What is the equivalent of header=0
in pandas
, which recognises the first line as a heading in gspread
?
pandas import statement (correct)
import pandas as pd
# gcp / google sheets URL
df_URL = "https://docs.google.com/spreadsheets/d/1wKtvNfWSjPNC1fNmTfUHm7sXiaPyOZMchjzQBt1y_f8/edit?usp=sharing"
raw_dataset = pd.read_csv(df_URL, na_values='?',sep=';'
, skipinitialspace=True, header=0, index_col=None)
Using the gspread function, so far I import the data, change the first line to the heading then delete the first line after but this recognises everything in the DataFrame as a string. I would like to recognise the first line as a heading right away in the import statement.
gspread import statement that needs header=True equivalent
import pandas as pd
from google.colab import auth
auth.authenticate_user()
import gspread
from oauth2client.client import GoogleCredentials
# gcp / google sheets url
df_URL = "https://docs.google.com/spreadsheets/d/1wKtvNfWSjPNC1fNmTfUHm7sXiaPyOZMchjzQBt1y_f8/edit?usp=sharing"
# importing the data from Google Drive setup
gc = gspread.authorize(GoogleCredentials.get_application_default())
# read data and put it in dataframe
g_sheets = gc.open_by_url(df_URL)
df = pd.DataFrame(g_sheets.get_worksheet(0).get_all_values())
# change first row to header
df = df.rename(columns=df.iloc[0])
# drop first row
df.drop(index=df.index[0], axis=0, inplace=True)
Looking at the API documentation, you probably want to use:
df = pd.DataFrame(g_sheets.get_worksheet(0).get_all_records(head=1))
The .get_all_records
method returns a dictionary of with the column headers as the keys and a list of column values as the dictionary values. The argument head=<int>
determines which row to use as keys; rows start from 1 and follow the numeration of the spreadsheet.
Since the values returned by .get_all_records()

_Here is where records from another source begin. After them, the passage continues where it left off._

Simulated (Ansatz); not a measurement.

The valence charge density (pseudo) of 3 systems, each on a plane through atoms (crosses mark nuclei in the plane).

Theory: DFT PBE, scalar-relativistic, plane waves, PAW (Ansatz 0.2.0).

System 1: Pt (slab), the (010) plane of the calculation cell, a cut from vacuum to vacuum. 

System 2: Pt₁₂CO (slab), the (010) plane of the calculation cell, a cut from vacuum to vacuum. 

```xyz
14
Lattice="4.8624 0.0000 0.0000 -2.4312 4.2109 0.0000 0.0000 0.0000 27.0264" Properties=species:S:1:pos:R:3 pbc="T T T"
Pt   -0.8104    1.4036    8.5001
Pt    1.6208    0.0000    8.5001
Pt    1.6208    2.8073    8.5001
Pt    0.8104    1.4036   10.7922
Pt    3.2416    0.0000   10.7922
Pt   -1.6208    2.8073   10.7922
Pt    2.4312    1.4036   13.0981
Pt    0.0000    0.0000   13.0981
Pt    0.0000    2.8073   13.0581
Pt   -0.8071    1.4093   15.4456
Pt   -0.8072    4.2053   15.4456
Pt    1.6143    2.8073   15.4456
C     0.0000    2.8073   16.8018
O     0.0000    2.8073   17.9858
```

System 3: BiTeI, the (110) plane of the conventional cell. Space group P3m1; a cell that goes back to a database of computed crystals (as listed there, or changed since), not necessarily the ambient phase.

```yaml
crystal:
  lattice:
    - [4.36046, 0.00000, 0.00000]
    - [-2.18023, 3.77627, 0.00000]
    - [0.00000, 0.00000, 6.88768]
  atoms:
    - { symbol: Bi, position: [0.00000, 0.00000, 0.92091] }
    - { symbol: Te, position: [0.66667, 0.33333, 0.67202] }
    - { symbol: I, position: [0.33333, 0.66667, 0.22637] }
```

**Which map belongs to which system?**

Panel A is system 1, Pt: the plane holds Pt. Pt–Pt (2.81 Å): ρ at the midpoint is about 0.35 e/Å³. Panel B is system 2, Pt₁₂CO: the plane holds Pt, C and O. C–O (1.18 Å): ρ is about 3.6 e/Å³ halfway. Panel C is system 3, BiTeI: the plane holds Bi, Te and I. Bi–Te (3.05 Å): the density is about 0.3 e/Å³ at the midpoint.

are lists of strings, the data frame constructor, pd.DataFrame
, will return a data frame that is all strings. To convert it to floats, we need to replace the empty strings, and the the dash-only strings ('-'
) with NA-type values, then convert to float
.
Luckily pandas DataFrame has a convenient method for replacing values .replace
. We can pass it mapping from the string we want as NAs to None, which gets converted to NaN.
import pandas as pd
data = g_sheets.get_worksheet(0).get_all_records(head=1)
na_strings_map= {
'-': None,
'': None
}
df = pd.DataFrame(data).replace(na_strings_map).astype(float)